An impressive survival; a rare broadside calendar from Rouen for the year 1790, printed within the first year of the Revolution. Presumably printed in 1789 for the following year, it follows the traditional, Gregorian calendar; the Republican calendar that would replace it was introduced in 1793.
That this broadside was printed as a ‘calendrier royal’ with woodcut portraits of the French monarchy at this time is jarring, though perhaps unsurprising. At the time of printing - late in 1789 or early in 1790 - the Revolution was still in its early stages, and France was still ostensibly a monarchy; the monarchy was only finally abolished two years later, in 1792. More striking is the survival of this broadside with its depictions of early French kings, through those succeeding years, which saw the abolition of the ancien regime, the execution of the King, the establishment of the First Republic and the Terror. Designed to be pinned up and publicly displayed, the established fold lines visible here suggest that it was kept thus, perhaps accounting for its survival.

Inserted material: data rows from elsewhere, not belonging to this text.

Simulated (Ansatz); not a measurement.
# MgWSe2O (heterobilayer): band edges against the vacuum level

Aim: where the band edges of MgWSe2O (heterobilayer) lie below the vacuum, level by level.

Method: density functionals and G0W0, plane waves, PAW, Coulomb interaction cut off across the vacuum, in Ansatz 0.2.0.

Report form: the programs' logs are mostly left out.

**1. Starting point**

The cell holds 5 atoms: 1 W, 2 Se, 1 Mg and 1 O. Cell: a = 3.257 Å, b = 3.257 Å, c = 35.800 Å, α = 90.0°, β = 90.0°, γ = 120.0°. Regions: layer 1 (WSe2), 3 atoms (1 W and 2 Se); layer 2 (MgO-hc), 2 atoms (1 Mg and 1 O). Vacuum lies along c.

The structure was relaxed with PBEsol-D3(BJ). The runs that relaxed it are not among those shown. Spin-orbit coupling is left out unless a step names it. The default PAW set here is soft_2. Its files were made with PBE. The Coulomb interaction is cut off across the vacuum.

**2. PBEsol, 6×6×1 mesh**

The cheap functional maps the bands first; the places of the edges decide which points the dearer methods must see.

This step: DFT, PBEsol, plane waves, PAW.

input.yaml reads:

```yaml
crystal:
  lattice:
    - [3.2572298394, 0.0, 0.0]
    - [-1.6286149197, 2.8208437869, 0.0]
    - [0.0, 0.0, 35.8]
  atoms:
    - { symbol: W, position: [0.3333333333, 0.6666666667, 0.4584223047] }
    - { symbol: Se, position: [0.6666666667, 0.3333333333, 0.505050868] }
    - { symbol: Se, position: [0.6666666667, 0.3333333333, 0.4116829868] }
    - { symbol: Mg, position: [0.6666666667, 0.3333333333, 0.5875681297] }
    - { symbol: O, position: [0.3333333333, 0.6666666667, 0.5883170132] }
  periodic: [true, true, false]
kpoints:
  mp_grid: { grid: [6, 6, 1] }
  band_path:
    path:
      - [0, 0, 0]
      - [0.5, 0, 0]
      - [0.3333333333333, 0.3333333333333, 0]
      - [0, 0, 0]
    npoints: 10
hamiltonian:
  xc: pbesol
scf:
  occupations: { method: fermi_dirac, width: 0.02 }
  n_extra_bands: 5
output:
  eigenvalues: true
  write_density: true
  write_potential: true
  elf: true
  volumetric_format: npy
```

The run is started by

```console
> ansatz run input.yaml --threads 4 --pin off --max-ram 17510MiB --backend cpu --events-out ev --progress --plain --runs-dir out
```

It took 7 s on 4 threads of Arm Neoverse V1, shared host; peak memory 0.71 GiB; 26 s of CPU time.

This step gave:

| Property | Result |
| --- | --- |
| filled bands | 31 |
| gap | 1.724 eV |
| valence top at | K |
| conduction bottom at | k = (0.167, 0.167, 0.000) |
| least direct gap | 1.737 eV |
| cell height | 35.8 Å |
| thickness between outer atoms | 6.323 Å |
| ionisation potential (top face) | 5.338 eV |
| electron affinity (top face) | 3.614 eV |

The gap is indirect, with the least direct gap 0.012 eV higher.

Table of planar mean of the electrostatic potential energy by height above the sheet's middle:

We have found only one other copy of this calendar, in France, in the Musée des civilisations de l’Europe et de la Méditerranée, Marseille (56.9.1.3 D). A surviving calendar in the same format from Lille, printed for the year 1791, is also titled ‘Calendrier Royal’, with the Gregorian calendar, though illustrated instead with woodcuts of coinage, rather than monarchs (Paris, Musée Carnavalet, G.29806); that printed for the following year, 1792, was renamed the ‘Calendrier Nationale’ (in the same collection, G.29825). Helot, 1908.